First would be if he showed signs of depression and/or demonstrated activities which suggested par of him wanted more interaction with others but he was too timid or uncertain how to pursue it. However, the fact you said he would actively and eagerly share what he learned with his family suggests he does not struggle with social interaction when he chooses to pursue them.

The other situation would be if he showed an inability to handle social interactions when they did happen. That would be something like not knowing how to speak to his peers when he is trying to engage with them or being unable to understand/empathis with another's perspective. You didn't mention these as problems, if they are I would post a seperate question for how to help him with these issues.

However, since you didn't mention any depression or difficulty in social situations it sounds to me like he is simply an introvert. About 1/4 of the population are introverted. There is no problem here, and nothing that needs fixed! In fact one of the areas where introverts struggle is the fact that people so often are trying to 'fix' them by trying to pressure them to engage in social interactions, making them feel guilty for not being more social, or otherwise implying that there is something wrong. I have a good friend who is an introvert but places significant pressure on herself to try to 'live up' to her friends expectations for her to socilize more, despite it leaving her feeling drained and overcommitted at times because she isn't getting the alone time she needs to recuperate from excessive social activities.

So in short I don't think it's a problem, and I specifically encourage you not to try to fix it unless you have a further reason to believe there is a problem. Trying to push him into more social activities likely would just leave him feeling emotionally drained and/or that there is something wrong with him when there isn't.

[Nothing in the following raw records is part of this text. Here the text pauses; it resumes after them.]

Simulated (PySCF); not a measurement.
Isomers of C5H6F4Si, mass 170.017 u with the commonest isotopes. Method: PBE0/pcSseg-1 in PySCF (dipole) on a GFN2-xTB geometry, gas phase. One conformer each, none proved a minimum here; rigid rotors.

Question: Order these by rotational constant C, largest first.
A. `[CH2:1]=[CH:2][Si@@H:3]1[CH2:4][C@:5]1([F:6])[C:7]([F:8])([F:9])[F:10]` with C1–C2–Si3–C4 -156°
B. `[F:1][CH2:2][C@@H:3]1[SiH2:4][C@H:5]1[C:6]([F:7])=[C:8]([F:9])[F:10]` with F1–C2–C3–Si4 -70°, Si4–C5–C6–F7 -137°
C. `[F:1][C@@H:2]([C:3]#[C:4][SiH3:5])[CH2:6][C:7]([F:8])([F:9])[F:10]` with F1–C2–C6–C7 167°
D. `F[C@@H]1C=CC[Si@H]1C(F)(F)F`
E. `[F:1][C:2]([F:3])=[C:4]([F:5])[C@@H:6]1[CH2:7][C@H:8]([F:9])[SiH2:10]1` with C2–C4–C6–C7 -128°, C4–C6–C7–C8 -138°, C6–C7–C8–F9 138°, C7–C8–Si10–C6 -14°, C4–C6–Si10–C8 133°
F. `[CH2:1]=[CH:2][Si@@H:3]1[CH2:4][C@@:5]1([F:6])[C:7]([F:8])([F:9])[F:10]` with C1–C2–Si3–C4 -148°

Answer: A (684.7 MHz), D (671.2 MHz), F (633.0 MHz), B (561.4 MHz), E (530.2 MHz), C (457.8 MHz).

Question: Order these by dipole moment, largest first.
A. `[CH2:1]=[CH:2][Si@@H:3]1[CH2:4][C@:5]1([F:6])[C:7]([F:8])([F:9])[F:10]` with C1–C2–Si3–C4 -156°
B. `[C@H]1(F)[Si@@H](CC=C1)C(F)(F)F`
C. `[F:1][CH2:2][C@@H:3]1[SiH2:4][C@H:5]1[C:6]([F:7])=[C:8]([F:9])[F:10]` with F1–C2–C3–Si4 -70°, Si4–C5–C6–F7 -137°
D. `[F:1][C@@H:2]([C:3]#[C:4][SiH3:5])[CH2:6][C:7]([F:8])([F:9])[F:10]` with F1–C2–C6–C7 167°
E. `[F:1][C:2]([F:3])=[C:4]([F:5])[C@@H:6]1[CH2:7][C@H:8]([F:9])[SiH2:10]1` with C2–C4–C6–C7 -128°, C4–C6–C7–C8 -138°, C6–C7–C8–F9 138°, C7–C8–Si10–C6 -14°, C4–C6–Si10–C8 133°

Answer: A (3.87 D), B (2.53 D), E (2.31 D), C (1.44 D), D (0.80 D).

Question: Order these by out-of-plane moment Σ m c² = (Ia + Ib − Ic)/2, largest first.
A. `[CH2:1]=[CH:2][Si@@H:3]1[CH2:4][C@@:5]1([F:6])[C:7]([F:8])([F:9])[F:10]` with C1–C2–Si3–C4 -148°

As to his writing I would appologize for accidentally reading it and promise him that you won't do it again. in fact as a peace offering I would offer him a better means of keeping it private, such as a lockable notebook, an hand-me-down computer he can write and save his writing on (which can be password protected if he chooses), or somewhere else he can keep it safe where no one can accidentally, or intentionally, read it. This show's sincerity in the intent to not read anything he doesn't want you to. He shouldn't have to feel he needs to encode everything he writes, as it interferes with the writing process and thus benefit he gets out of writing to have to constantly stop to translate it. Getting him a safe space where he is confident his writing is his own would be better.

I would continue to let him know that when he is ready to share any of it you would love to her it, but also that he doesn't have to share it if he doesn't want to and that is fine also. Basically make it clear that you recognize that this is something important to him and he is allowed to do what he wants with this time.

Separate from the above there is the statement about 'harmful thoughts', and his writing being 'above his age'. This implies that you found something worrying about what was read at some point, though It's hard to be certain without more detail. If for some reason what he wrote did worry you I would not cut him off from his writing, as that is an important emotional outlet for a child, in fact it's all the more important that they feel their writing is secure. Instead seeking ways to communicate with him outside of his writing, to help him feel secure in communicating what he is feeling verbally to you or his family, would be best. I could go into more detail, but I don't want to waste too much time when I'm not sure if I'm interpreting the situation right, so I'd instead say if you post a second question about how to help a child to work through anything that he may have expressed in his writing with a little more detail we could give ideas for good way to handle it.

Having said that one thing I've learned working with children is that adults don't always give them enough credit. Many things that someone may think is above their age level isn't. Children can have complex emotional and developmental through processes, and at that age he is no doubt going through thoughts about relationships and sex as well. I would say if whatever he wrote would not be concerning to you were an adult to write it then it probably shouldn't worry you that he is, unless it's showing an in-depth knowledge of something he should not have been exposed to.